The problem is not the game, but the players. More players want instant gratification, hiding behind excuses like "I can't play the whole day, I have a life to live". Well, so do I! Yet I'd want a game that is slower paced. People rush to endgame, clear all content and leave because there is nothing to do. And with a fast paced leveling people with little time get left behind even faster.
Grinding in itself won't solve any problems though, the battle system should be more complex so you actually LEARN something by leveling up. Class quest should not simply be a story, but actually teach you about how to play the class. PGL quests were quite good, teaching you about combos and how you have to keep up greased lightning. I hear GLD quests have an NPC tank stuff for you and when you pull aggro from them you get nearly oneshotted. How are tanks supposed to learn how to hold aggro?
Another point I agree with the OP on is, elements. They, as well as many other things were cut out because things are "causing too much stress", as Yoshida worded it. Same with more behavioral patterns and aggro methods for monsters. The monster AI is dumber than a brick. Collision detection? Too stressful. Realistic movement animation? Too stressful. Might as well just jump off a bridge, breathing is too stressful too!

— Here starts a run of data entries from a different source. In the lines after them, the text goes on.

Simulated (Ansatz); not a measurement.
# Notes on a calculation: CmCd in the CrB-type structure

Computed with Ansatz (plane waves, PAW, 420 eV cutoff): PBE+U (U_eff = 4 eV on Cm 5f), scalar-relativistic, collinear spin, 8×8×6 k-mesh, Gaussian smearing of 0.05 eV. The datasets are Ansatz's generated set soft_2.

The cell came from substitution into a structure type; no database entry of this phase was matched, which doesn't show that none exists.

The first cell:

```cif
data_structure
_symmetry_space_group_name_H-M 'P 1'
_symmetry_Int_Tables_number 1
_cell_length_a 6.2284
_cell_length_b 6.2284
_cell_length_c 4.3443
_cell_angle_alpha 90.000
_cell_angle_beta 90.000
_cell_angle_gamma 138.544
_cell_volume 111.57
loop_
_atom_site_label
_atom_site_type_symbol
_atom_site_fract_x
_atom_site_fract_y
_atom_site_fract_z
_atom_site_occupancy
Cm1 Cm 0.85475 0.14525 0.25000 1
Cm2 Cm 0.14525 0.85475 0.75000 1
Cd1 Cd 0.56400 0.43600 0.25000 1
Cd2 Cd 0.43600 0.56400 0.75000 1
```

I also see people complaining how crafting and gathering is slow. Are you kidding me? I get 90% HQ crafts, netting me 60k exp + crafting exp per leve, make that 180k with repeatable hand-ins at level 30. In 1.0, we were getting 200-400exp per craft at level 30 and 2-4k per leve. It did get better after adjustments, but still not comparable to the pace we get now. And crafting still got degraded to materia melding instead of being an actual class. No one is saying to make leveling a craft a requirement, but it should at least be an alternative to farming tomes. Yet people are seemingly fine with it, even though farming mats would be easier once you level a DoL - just like you had to level a battle class.
Alas, they have to cater to the crowd to get money, which is why the game is how it is now.